9 Horror Movie Kids Who Had A Blast Playing Creepy And Tormented Characters

To what extent are child actors in horror movies exposed to the macabre material they're working with? As it turns out, they're often (and surprisingly) barely exposed to anything bloodcurdling at all. Film editing is a remarkable art that, when done right, can make an IRL walk in the park look like a cinematic walk through a human slaughterhouse. As you'll learn from this list, many quintessentially creepy horror movie kids had no idea they were even being ominous.

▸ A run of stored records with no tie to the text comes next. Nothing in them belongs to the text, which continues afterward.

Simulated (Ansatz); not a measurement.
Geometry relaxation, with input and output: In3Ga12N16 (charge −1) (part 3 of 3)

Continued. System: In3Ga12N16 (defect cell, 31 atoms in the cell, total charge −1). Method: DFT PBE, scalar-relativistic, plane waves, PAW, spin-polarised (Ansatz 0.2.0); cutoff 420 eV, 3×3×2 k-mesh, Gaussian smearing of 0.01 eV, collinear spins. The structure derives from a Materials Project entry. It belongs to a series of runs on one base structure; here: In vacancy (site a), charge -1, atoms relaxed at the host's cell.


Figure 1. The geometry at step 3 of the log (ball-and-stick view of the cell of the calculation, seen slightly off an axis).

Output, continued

Encountering horror movie children who didn't realize they were in horror movies isn't unusual; Danny Lloyd in The Shining famously had no clue he was starring in one of the scariest films of all time, and Linda Blair mostly had a lot of fun playing the fearsomely possessed Regan MacNeil in The Exorcist. If you've ever wondered how kids in inappropriately adult films were sheltered from the proverbial storm filming around them, read on: the Freddy Kruegers and murderous dolls that have always scared you may be cuddlier than you think.


  • When Danny Lloyd was chosen to play little Danny Torrance in The Shining, director Stanley Kubrick was determined to make sure he remained sheltered from the horrors of the Overlook Hotel. According to lore, Kubrick was "highly protective" of Lloyd, who was only 6 at the time of the shoot; the director even opted to use dummies (as opposed to body doubles) as stand-ins for some of Lloyd's most harrowing scenes.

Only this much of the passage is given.